A couple of plants came back with us, a palm and a purple leafed thing growing along a roadside. Both were uprooted with an oops movement of my wrist, and wrapped in a damp bathing suit for the plane trip home. Amazing how shallow some roots are, how easily plants are plucked.

And now, back to here.

Last year, I do believe, I announced would be the perfect spring. When everything would manage to flower at once and remain for weeks in full bloom. This did not happen. A late frost did it in, destroying a season’s worth of hydrangeas for most of us, and nipping in the bud whatever was in bud.

A disaster.

Ah, but this year is something different. We are now well past the last frost date for DC, and the variety of blossoms is fabulous to see, lingering weeks longer than usual even as the roses and other May flowers get set to frolic.
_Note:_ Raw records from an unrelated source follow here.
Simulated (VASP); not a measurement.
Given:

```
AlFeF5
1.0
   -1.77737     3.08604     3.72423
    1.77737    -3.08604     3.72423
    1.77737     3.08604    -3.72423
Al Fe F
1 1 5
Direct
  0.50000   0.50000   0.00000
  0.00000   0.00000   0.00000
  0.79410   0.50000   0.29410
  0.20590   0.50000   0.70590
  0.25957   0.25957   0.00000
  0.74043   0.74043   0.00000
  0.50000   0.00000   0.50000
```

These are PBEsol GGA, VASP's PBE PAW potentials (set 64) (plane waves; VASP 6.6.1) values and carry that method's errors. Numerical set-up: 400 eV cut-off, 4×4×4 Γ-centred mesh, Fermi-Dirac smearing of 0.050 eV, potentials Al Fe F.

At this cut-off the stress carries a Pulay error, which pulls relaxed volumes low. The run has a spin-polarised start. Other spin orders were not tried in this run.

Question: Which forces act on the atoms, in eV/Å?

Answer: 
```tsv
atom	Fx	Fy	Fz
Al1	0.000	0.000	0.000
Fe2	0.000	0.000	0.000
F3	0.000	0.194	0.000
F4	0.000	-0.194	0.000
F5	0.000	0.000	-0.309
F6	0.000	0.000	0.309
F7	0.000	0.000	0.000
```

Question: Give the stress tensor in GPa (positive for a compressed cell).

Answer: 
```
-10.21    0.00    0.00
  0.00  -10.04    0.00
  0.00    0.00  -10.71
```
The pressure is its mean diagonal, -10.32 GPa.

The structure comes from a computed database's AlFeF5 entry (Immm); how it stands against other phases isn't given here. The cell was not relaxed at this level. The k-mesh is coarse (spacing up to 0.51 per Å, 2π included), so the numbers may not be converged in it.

It’s quite a show out there. Go forth and enjoy. They’re threatening summer temperatures in a few days, and spring will be kaput.

—Stephanie Cavanaugh

LittleBird “Stephanie Gardens” shares her horticultural aperçus with us every Thursday.

 



One thought on “Green Acre # 100: Spring Is Bustin’ Out All Over

  1. Jean Gordon says:

    I was just about to ask you about the plants you kidnapped (wrapped in a wet bathing suit) on your exit from your favorite vacation spot and whalla its all in your new article…loved it!!
    thanks …..keep writing Stephanie.